What do ballistics, problems, the devil and dance have in common? What is the secret affinity between these four concepts? There is common denominator between having a problem, bumping into the devil, accepting a dance invitation and being hit by a bullet. Etymologically speaking, they all share the same root, from Greek, ballein, which means, “to throw so as to hit“. Something has been thrown, something falls in the middle, something appears unexpectedly in front of you, all of a sudden something hits you, and unexpectedly you are invited to dance. But what or who throws? What is thrown? What does its trajectory look like? What does it encounter? What is hit? How does being hit affect it? Can violence trigger movement?
A difficult dance is not one that is difficult to perform, but a dance that creates difficulties and problems in the space, that becomes an obstacle, that paralyzes you. When does dance become a problem? When does a body that is thrown across the space become a difficulty, a puzzle or a astonishing event? The problematic body—the dance that becomes a problem—is the moving body that movement generates a problem in the space, a movement that implies a difficulty, a dance that hits you, that puzzles you. How can a dance hit?

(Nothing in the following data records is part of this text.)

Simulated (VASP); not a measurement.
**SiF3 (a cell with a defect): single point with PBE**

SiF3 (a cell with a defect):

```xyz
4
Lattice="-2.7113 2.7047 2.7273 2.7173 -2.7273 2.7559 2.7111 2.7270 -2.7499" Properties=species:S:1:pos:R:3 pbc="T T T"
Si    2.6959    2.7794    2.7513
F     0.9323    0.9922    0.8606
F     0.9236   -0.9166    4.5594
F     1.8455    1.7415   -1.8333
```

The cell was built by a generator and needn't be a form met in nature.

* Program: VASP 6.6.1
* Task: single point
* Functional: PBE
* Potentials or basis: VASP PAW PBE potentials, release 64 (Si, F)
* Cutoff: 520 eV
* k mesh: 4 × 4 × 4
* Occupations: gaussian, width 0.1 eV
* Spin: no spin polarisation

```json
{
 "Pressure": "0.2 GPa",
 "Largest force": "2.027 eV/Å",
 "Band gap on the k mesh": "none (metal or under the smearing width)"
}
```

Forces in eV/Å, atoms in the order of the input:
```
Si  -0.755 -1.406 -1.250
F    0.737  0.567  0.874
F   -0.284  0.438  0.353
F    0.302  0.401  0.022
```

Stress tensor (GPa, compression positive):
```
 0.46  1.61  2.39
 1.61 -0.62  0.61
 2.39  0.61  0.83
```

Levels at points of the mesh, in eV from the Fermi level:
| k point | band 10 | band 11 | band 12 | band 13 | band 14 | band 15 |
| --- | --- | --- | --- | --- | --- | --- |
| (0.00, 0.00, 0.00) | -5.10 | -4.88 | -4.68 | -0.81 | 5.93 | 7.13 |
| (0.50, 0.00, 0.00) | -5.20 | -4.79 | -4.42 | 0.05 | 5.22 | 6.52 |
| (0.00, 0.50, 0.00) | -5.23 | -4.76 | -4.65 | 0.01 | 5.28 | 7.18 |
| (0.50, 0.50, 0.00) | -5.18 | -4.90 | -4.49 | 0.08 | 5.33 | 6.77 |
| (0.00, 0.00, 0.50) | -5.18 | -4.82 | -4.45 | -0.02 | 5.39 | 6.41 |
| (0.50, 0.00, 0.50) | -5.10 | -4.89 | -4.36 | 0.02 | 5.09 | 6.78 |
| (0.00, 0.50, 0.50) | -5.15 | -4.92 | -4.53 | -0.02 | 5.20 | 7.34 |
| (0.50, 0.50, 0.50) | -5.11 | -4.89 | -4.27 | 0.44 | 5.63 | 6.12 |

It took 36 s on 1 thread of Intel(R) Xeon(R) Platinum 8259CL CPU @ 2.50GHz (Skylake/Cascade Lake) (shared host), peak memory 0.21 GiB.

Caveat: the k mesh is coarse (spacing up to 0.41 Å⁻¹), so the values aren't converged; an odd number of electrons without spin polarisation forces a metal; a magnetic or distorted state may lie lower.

These questions will be the starting point for Dangerous Dances, a 5 days workshop and seminar. Dance and philosophy will meet around the question, “What does it mean to dance a problem?”
The participants will be encouraged to confront their own practices with the aforementioned topics. The 20 hours will combine theoretical and physical approaches to dance and choreography. The main methodology will consist of giving problematic tasks to each other in order to trigger and stimulate movement.